Atlantic Legal has filed an amicus brief in the Pennsylvania Supreme Court in Tincher v. Omgea Flex, Inc., a design defect case which arises out of the failure of flexible steel piping carrying natural gas which was struck by lightning, resulting in a serious fire.
The Pennsylvania Supreme Court asked the parties (and amici) for supplemental briefing on two questions: (1) Whether Pennsylvania should replace the strict liability analysis of Section 402A of the Restatement (Second) of Torts with the analysis of the Restatement (Third) of Torts: Product Liability, section 2 and (2) Whether the holding should be applied retroactively.

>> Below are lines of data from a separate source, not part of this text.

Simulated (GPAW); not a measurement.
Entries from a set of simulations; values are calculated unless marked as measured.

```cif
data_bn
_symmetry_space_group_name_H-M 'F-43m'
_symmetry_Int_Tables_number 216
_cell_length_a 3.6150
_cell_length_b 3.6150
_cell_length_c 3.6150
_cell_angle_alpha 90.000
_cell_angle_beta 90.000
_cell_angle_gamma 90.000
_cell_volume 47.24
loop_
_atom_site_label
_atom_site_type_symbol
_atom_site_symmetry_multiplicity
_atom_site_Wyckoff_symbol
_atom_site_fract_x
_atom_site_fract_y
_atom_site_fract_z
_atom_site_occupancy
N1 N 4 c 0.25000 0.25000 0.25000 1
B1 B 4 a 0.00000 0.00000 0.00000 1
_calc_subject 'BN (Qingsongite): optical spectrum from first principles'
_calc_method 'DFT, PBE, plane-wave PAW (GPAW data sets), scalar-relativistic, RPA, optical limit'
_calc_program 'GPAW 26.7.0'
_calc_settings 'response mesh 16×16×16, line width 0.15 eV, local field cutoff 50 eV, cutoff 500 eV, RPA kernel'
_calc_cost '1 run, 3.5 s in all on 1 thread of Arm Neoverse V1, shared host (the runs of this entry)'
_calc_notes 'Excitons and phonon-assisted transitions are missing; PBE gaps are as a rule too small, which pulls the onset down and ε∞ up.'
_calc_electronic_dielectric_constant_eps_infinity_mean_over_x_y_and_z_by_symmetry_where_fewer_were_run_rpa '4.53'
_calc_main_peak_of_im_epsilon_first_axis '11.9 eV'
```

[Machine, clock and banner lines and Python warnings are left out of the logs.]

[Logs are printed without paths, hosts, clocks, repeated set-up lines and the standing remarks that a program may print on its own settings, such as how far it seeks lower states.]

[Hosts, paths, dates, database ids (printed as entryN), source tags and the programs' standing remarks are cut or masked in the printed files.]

The Restatement (Third) (issued in 1998) is a major overhaul of the Restatement (Second) of Torts, (1966) on the issue of strict liability for product defects.. The Restatement (Second) contained a single provision dealing with products strict liability, Section 402A. The major thrust of this section was to eliminate privity, so that any person injured by a defective product, not just the purchaser, could directly sue the manufacturer and members of the chain of distribution. The Restatement (Third) emphasizes safer product design. The core provision of the Restatement (Third), 2, states that a product is defective when, at the time of sale or distribution, it contains a manufacturing defect, is defective in design or is defective because of inadequate instructions or warnings. To prove design defect, the Restatement (Third), unlike the Restatement (Second), requires a plaintiff to demonstrate the existence of a reasonable alternative product design (RAD). Comment d to 2 of the Restatement (Third) defines RAD in terms of the risk-utility balancing test: whether a reasonable alternative design would, at a reasonable cost, have reduced the foreseeable risk of harm posed by the product and, if so, whether the omission of the alternative design by the seller . . . rendered the product not reasonably safe.
One of the themes of the Restatement (Third) is to avoid doctrinal tort categories such as negligence, strict liability, and breach of warranty and instead define product defect functionally in terms of its design, manufacturing, and warning.
The utility-based approach acknowledges that no design is completely risk-free, and sellers should only be liable when the harm in question was reasonably preventable through the adoption of a practical alternative design available at the time of sale. It further presumes the manufacturer made a reasonable choice in choosing its particular design. Burden of proof is rightly put on the plaintiffs to demonstrate, on an objective basis, that the manufacturers choice was unreasonable. Adopting the Third Restatement both creates a rational system of products liability and creates predictability in decisions that makes litigation more efficient.
The Foundation argues that Pennsylvania should explicitly adopt Restatement (Third) of Torts: Products Liability. Pennsylvanias implementation of the Restatement (Second) has been inconsistent, contradictory, somewhat illogical, and confusing. While repeatedly stating in decisional law that strict product liability law allows of no negligence concepts, the Pennsylvania Supreme Court and Superior Court have created numerous exceptions that do, in fact, import negligence concepts (such as forseeability or intended use).
Strong concurring opinions and dissents in recent Pennsylvania Supreme Court cases have called for a clear break with the Restatement (Second), and a majority of the Pennsylvania Supreme Court has agreed that the strict liability doctrine in Pennsylvania has become muddied. The U.S. Court of Appeals for the Third Circuit, when called upon to apply Pennsylvania law has at least since 2009 predicted that Pennsylvania would adopt the Restatement (Third), and has decided cases applying Restatement (Third) rules.
In addition, the Restatement (Third)s approach is doctrinally more consistent with the trend in Pennsylvania, and is more consistent with the way manufacturers make decisions about the design and marketing of products.
The Pennsylvania Supreme Court should be commended for seeking input on whether to adopt a new products liability standard. This is the sort of issue that is both doctrinally and practically important.
Atlantic Legal elected not to take a position on the question of retroactive application, but observed that should the court decide to make the change retroactive there were numerous procedural mechanisms and safeguards to protect plaintiffs and their counsel from any negative impact the new standard would have on their presentation of their case.